Build Your Own Dataset

In high energy physics, commonly, data is stored in a *.root file. In this tutorial, you will learn the dataset structure of HyPER and we will show you how to build your own GraphDataset from *.root files. We are going to use semi-leptonic ttbar events as an example for this tutorial.

Dataset Structure

HyPER uses HDF5 to store data, it contains two data groups: INPUTS and LABELS. The structure of our dataset is as follows:

|- INPUTS           |- LABELS
|--- JET            |--- JET
|--- LEPTON         |--- LEPTON
|--- MET            |--- MET
|--- GLOBAL

The INPUTS datasets JET, LEPTON and MET have same size along dim=1, and contain the "features" of these objects. The GLOBAL dataset stores event-wise information.

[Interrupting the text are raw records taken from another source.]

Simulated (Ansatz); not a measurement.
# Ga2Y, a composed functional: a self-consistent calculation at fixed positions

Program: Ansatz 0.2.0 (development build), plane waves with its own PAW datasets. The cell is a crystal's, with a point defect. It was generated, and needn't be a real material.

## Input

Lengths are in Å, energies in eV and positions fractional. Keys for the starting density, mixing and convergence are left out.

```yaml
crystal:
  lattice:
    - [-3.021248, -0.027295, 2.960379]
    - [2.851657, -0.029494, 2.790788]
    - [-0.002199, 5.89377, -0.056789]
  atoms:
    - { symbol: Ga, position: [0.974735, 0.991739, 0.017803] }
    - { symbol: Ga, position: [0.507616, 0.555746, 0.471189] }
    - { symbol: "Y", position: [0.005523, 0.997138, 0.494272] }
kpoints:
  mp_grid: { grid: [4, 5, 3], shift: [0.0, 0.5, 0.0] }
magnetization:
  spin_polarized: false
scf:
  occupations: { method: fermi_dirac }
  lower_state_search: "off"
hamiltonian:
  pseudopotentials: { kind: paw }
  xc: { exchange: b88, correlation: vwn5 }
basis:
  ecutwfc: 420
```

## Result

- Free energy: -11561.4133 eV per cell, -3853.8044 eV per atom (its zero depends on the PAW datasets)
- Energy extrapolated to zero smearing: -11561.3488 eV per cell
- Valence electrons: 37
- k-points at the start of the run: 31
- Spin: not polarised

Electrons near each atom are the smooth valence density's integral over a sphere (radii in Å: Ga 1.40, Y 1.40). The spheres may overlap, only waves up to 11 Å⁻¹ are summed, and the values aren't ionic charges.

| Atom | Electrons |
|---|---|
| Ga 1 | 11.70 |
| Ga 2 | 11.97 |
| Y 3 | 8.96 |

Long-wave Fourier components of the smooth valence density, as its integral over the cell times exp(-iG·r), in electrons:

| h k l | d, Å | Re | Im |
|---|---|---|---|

Each final state (here MET is used as an approximation for the neutrino) is assigned an integer, stored in the corresponding dataset in LABELS. This integer can be used in the dataset config file to determine the (hyper)edges to reconstruct.

Note

Some features are only available for certain objects, such as "charge" for leptons (not jets), "btag" for jets (not leptons). We recommend the use of 0 as a placeholder for the missing features in such case.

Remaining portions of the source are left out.